Monday 15 August 2011

I owe it all the crime… Celia Rees

My writing career, that is.
I began by writing crime fiction and the genre that is still close to me heart. Thrillers are still my favourite kinds of books. Exciting, page turning and the best are as well written as anything else you’ll find on the shelves.

I first started writing when I was an English teacher, interested in my students’ reading, and this decided my audience. At the time (in the 1980s) among the few authors who wrote specifically for teenagers, certain names stood out. 

American writers: Robert Cormier, Lois Duncan (who wrote I Know What You Did Last Summer) and Patricia Windsor; Alan Garner and Aiden Chambers in Britain were writing books that read like adult novels but with teenagers at the centre of the action. 

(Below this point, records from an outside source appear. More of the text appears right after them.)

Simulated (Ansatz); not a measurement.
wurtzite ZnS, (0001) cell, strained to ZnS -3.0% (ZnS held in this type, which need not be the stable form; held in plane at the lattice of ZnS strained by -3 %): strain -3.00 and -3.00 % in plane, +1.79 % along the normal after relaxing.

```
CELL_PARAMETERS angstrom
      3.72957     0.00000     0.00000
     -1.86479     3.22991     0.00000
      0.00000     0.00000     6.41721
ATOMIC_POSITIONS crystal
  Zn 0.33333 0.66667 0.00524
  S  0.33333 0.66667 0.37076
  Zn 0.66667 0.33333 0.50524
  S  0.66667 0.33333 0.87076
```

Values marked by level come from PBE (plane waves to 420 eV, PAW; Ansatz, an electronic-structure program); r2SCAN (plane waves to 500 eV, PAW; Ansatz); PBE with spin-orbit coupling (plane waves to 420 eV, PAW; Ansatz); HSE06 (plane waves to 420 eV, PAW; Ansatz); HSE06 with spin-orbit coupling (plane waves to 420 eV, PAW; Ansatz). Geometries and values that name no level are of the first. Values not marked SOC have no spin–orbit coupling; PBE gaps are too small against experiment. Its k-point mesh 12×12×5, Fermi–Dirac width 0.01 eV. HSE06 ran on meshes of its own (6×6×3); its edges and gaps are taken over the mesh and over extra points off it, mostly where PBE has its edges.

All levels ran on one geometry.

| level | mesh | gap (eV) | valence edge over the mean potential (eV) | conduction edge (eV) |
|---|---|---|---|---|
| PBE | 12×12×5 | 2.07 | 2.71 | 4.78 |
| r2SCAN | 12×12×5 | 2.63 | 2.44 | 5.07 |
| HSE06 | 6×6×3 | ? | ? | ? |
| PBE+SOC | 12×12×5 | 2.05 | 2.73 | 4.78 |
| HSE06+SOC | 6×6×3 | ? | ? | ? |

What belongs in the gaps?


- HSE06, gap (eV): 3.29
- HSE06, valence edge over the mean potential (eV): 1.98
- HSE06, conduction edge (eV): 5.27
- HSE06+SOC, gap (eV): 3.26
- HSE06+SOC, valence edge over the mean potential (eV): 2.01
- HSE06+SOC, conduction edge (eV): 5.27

Many (although not all) of these books were thriller and most of them American. My students loved them, but they wanted to know why there were so few written about British teenagers. People like them. They had a point and that was when I thought that I might have a go (as you do).
I enjoyed reading these books, too, but I was also interested in what was happening in the adult thriller market. There were an increasing number of crime books being published that had been written written by women with strong female protagonists: Sara Paretsky, Val McDermid, Sarah Dunant and Gillian Slovo were all writing books where the P.I. or the main character was a woman.

I thought maybe I could put the two things together and write a thriller for teens that would read like an adult thriller and would have strong female characters, in the manner of the writers I had come to admire. 

This might have stayed just an idea but then a friend of mine told me a true story about how she’d taken a group of students on an Outdoor Pursuits trip to Wales and how they had got caught up in a murder hunt. 

The story had all the elements I needed: a violent crime had been committed, a murderer was on the loose, heading to an isolated spot in the middle of no-where with a group of ordinary British teenagers heading for the very same place. 

It was a gift and even then, before I’d started writing, I knew that such offerings happen rarely. It was just too good a chance to pass up and I used it as the central story in my first novel Every Step You Take (now long out of print).
I soon learnt that there was more to writing a thriller than a plot, true or not. I wove another true story into the narrative, involving a girl and a boy on the trip and a romance turned sour by male possessiveness, violence and jealousy. 

For me, the best crime fiction is not just a sequence of violent actions or a series of puzzles, it tells us something about the human condition. Similarly, the best teen fiction is not issue driven, they are there as part of the action, the whole picture.


I went on to write more two thrillers, Colour Her Dead and Midnight Hour, before moving on to other genre. My thrillers are all out of date but I regard them with great affection. They were my proving ground. The place I learnt how to write. I have never forgotten or, I hope, lost the storytelling skills I learnt when writing them.


With my next book, I’m going back to my roots.


This Is Not Forgiveness - publishes February, 2012


Celia's website www.celiarees.com
Celia's Facebook Fan page:


Celia will be in conversation with Nicola Morgan at the Edinburgh International Book Festival on Sunday, August 21 • 12:00pm - 1:00pm
For more information go to www.edbookfest.co.uk

5 comments:

  1. I don't really read many thrillers but there is a thriller element to my next book, Illegal and I do agree that for this genre to work there has to be much more than the race to solve the mystery. As in all good novels, characterization is paramount. Lovely post Celia and I look forward to the new book.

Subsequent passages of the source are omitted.